Sunday, March 11, 2007

More Than Five Years Later: Afghanistan

The other war goes on. I've mentioned before that it was reading about Afghanistan that more than anything convinced me that we had no business going to war in Iraq. The war in Afghanistan was never finished and there were plenty of early signs that Rumsfeld and the rest of the Bush Administration didn't know what they were doing and some early blunders in Afghanistan were the proof. Actually the failure of the senior Bush to address Afghanistan in during his own term in office seems to be the one case where junior copied his father and failed to finish the job he started—before rushing off to a war we did not need.

Here's a story by Guy Kuvnor of the Santa Rosa Press Democrat about Afghanistan and local memories in the US:
Hanifa Anwarzai, a former elementary school teacher in Kabul, remembers Afghanistan at peace.

"The kids would draw pictures of flowers, of beautiful women. Good stuff," said Anwarzai, 57, a Santa Rosa resident and a grandmother.

Soviet forces swept into Afghanistan in 1979, ushering in a nearly 30-year period of war that drove 5 million Afghans - including Anwarzai's family - into exile.

Children saw their fathers slain and the once beautiful schoolroom drawings now depicted "the guns, the tanks, people being killed," Anwarzai said.

She and her husband, Kabir Anwarzai, 65, have never lost their concern for an Afghanistan that quickly dropped from the American consciousness after Sept. 11 and Round 1 of the war on terrorism. With violence and the headlines it generates ratcheting up, the conflict some call a "forgotten war" is coming back into focus.
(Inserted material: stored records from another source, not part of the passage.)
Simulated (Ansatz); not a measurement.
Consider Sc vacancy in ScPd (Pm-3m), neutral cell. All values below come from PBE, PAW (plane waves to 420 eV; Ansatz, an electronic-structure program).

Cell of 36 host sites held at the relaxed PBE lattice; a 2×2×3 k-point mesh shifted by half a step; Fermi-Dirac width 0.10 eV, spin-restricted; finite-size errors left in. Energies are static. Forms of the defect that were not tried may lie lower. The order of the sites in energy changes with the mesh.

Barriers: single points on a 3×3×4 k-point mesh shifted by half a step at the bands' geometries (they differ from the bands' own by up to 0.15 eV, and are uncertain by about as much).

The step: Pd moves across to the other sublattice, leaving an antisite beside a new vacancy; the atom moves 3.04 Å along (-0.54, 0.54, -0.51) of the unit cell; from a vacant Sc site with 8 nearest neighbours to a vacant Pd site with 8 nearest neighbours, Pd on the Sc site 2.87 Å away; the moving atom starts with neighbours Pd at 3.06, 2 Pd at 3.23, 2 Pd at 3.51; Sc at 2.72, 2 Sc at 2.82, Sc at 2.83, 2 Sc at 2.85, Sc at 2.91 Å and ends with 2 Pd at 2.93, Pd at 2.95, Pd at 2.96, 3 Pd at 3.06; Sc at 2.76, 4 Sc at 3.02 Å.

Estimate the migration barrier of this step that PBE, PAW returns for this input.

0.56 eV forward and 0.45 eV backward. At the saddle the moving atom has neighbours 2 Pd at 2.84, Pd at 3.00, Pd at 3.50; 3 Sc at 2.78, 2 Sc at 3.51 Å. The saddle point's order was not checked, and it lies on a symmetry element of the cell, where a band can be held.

The U.S. mission, it turns out, was not completely accomplished, and local members of Congress and others are re-engaging their attention on Afghanistan...

(snip)

...as America shifted its forces and fortune to Iraq in 2003, the Taliban and al-Qaida, never eradicated, regrouped in the mountainous tribal area of neighboring Pakistan. Fueled by profits from the world's largest opium trade, discontent among impoverished Afghans and a weak central government in Kabul, the insurgents renewed their aggression.

With the snowbound mountain passes along the border due to clear in a month or two, Afghanistan is bracing for an assault by fundamentalist Muslim insurgents that may be the bloodiest since 2001.

And the war goes on. I give Bush an F in Afghanistan for not finishing the job. I give him an F in Iraq for lying about the war and not having a plan. I give him an F for Iran for not sitting down to talk. I give him a D- for spending five years on North Korea only to end up where Clinton had left things in reasonable shape, though Bush could have improved things if he knew what he was doing. I give him a big F for the strategic damage he has done to our foreign policy worldwide.

But I don't know which is the biggest failure: Bush's foreign policy or the failure of voters to send him home in 2004. If the media had been doing its job back then, our country might already be turning around Bush's failed foreign policy.